Over the past year I’ve been using the USB output from my MacBook Pro sparingly. This was not my original intent, but ever since I set up a NAS drive the Lumin A-1 Network Music Player (Issue 248) has been my go-to digital source. Consequently, USB kind of fell off the radar. However, having just powered up the excellent new Esoteric K-03x, which is equipped with USB and multiple 32-bit DACs, I thought it a good time to put a little USB back in my life. Fortuitously, I also had two new USB cables on hand—the makings of a tidy little comparison.

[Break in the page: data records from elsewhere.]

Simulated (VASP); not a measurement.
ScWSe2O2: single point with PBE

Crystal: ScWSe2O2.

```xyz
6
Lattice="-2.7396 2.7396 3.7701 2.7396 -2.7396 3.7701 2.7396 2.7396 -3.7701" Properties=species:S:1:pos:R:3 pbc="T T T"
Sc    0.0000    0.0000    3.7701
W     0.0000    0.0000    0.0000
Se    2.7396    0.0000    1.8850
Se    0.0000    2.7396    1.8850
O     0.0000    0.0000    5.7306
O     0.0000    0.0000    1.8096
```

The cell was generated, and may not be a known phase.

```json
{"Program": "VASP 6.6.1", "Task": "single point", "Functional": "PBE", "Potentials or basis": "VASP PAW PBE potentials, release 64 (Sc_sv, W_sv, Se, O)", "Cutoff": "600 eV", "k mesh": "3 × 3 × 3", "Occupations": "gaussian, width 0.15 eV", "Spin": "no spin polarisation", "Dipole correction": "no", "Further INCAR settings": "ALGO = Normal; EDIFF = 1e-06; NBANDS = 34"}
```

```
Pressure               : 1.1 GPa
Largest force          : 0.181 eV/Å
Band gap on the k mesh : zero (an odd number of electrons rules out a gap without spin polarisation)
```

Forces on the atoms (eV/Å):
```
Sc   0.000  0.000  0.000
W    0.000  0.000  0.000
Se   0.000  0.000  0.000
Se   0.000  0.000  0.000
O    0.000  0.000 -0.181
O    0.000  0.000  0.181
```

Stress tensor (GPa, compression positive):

For the tests I used a MacBook Pro, running iTunes/Pure Music, connected via USB to the Esoteric K-03x, a Classé Audio CP-800 preamp and CA-D200 amplifier, and the Dali Rubicon 6 or TAD CE-1 loudspeakers. Loudspeaker and interconnect cables were Synergistic Research Atmospheres, and power cables were Audience Au24SE’s.
Clarus Cable Crimson USB
Clarus Cable has quickly gained a well-deserved reputation for standout performance at reasonable prices (for the high end anyway). Its USB cable uses conductors of 22-gauge PCOCC (Pure Copper by the Ohno Continuous Casting) and 6% silver plating. Power conductors are 20 gauge. Clarus uses proprietary twisting to reduce noise and jitter, and separate shielding for both signal and power conductors. The five separate shields in the Crimson include aluminum foil, copper foil, and braided silver-plated copper. Signal conductors are insulated with high-grade, high-density polyethylene, while the jacketing is PVC with nylon braiding.
The Clarus USB nails the middle range of the musical spectrum with a fullness of body, a timbral warmth, a transient alacrity, and an overall honesty that calms and relaxes the ear. As I listened to Laurel Massé’s luminous a cappella performance of “How Can I Keep From Singing,” I was struck by how persuasively warm and articulate the character of this cable was. Its balance and its light touch with vocal sibilance were excellent.
During the Tchaikovsky, the Clarus USB reproduced Anne Sophie-Mutter’s violin with a little more grit, a little more tension in the upper octaves, yet had a nice enveloping warmth and weight with larger stringed instruments like cello and contrabass. Low-end response was powerful and expansive with hints of added bloom that on one level conveyed a lively venue atmosphere but on another suggested some minor pitch ambiguity.
Throughout this survey I kept returning to the ballet section of Vaughan Williams’ The Wasps, specifically the opening flute theme with harp accompaniment (later joined by percussion triangle and strings). In this delicate example of low-level interplay the Clarus was slightly darker in character and transparency seemed ever so slightly muted—a minor subtraction.
Summary: The Clarus is an authentic bargain with performance that flirts with top-tier cables. A terrific upgrade cable (a standard-setter in this range) for nascent and experienced computer-audio fans alike.